What a great discussion! As a girl growing up here in NE Indiana, my father worked 40 hours a week in a factory. When he wasn't working there we went out and cut wood to burn in our coal and wood burning furnace. One of my jobs was piling brush from the cuttings, unloading the wood when we got home and then throwing down into the basement and stacking it up. It was hard work for us kids, I also helped my mom do the laundry. We had an old Maytag wringer washer with double rinse tubs and we hung our clothes out on a clothesline. Most of my clothes were hand-me-downs from friends. We went fishing and dad and my oldest brother went hunting for the meat we ate. Mom had a huge garden that I helped weed and helped when it came canning time. We made jelly from our grape arbor (dad made wine..mmmm).
Now, at 52 I still consider myself a redneck. I live in a pole barn (til I get move to MO). I have a composting toilet, I heat water on my stove to do my dishes, I use a garden hose to fill my washing machine to do laundry and I love the smell of my clothes when hung out on a clothesline (takes me back to my childhood). I do have a dryer and I use it in the winter. I don't think there is anything wrong with shopping at Good Will. You can get some really great clothes there and why pay enormous prices for something that you can get for a few bucks!

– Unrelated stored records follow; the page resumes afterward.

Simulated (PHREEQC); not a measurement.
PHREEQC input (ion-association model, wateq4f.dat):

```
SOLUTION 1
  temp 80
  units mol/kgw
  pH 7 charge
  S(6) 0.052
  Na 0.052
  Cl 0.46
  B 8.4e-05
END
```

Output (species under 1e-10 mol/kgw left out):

I love to go hunting, fishing and have great big cook-out parties. Hubby and I had one a few years back and we had over 300 people show up. People brought food, drinks, and one friend who worked at a Fireworks place set a fireworks show that lasting over a half hour. The party started on Friday night and we had people camped out til sunday! One friend even road his horse in on friday and camped all weekend, giving kids rides on ole' Dusty.
I'm pretty much broke, but I have my hubby, my dogs and cats and my pick up truck and I am very happy. And I love country music... I am proud to be a redneck!

P.S. Another thing I did growing up was go with my dad and big brother and help them shear sheep. My job was to tie the wool into bundles after they sheared a sheep.. I loved every minute of it. (well, except the sheep ticks )

Last edited by mamagator54; 03-20-2007 at 07:52 AM.. Reason: need a p.s.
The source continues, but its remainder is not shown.